Monarch, in our front yard |
Bill Hybels, founder and pastor of Willow Creek in Chicago, has fallen. He engaged in much adulterous activity over the course of his ministry. The elders of Willow Creek failed to address this in the proper way. A few weeks ago, they all stepped down from leadership. So did their two new pastors.
Willow Creek is imploding.
This is sad for many of us.
When I was a campus pastor in the 1980s I was having coffee with an older pastor who was a mentor to me. We were talking about loving our wives as Christ loved the church and gave his life for her. I will never forget the moment he looked me in the eye and issued a warning.
"Never," he said, "meet with a woman in private. If you meet in your office, never do it unless your secretary is nearby in the building."
Then he spoke words that have forever stayed with me. "Do not think you are above this. Much better people than you have fallen into adultery."
Warning.
Many are now commenting on what is happening with Willow Creek. One is missiologist Mike Black. He gives a different kind of warning. In "Pastoring in a post-Hybels world" Black writes:
"Now that the wheels are falling off the influence of Willow Creek Church, and the GLS struggles to find its place in a post-Hybels world, I wonder if we can all now finally be free of vision statements and strategic plans and KPIs and all the other paraphernalia from 1980s corporate leadership theory.

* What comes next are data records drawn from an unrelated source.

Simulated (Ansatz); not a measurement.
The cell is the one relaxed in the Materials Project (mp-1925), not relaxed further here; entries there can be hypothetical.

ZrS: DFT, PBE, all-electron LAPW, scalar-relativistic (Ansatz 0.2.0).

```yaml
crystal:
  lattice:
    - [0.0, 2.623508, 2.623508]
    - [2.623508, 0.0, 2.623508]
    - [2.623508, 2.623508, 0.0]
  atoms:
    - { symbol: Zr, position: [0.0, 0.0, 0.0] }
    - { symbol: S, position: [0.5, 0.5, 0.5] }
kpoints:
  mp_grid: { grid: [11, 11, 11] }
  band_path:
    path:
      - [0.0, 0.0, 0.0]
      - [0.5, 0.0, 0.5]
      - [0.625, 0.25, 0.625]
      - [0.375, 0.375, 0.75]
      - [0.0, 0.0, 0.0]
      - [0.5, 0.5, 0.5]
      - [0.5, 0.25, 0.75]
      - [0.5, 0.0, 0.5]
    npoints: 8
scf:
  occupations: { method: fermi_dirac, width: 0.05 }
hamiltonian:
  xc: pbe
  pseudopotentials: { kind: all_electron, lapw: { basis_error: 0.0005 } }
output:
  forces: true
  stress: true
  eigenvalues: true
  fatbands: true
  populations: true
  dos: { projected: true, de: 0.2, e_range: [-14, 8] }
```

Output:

But what does that leave us with? After two generations of professional leadership theory, what’s a pastor to do? Maybe turning back to the Bible might help (insert sarcastic tone here).
You see, while the church has been obsessed with leadership, the subject as we understand it hardly ever comes up in the Scriptures. As New Testament scholar, David Starling writes,
“When you go looking in the Bible, you realize pretty quickly that leadership can hardly be found there at all. The Bible certainly contains a host of concrete instances of individuals, tasks, offices, and images that you might want to connect in some way with the category of leaders and leadership: mothers, fathers, shepherds, sages, prophets, judges, priests, kings, messiahs, apostles, pastors, elders, overseers … the instances are everywhere. But the abstraction, the umbrella term leadership, hardly rates a mention.”
When you look at the metaphors Paul seems to prefer – mother and father, steward and herald – you see they speak of relationship, intimacy, care, faithfulness, duty, and responsibility.
All four of those images speak the twin emphases of ministry: God’s Word and God’s people."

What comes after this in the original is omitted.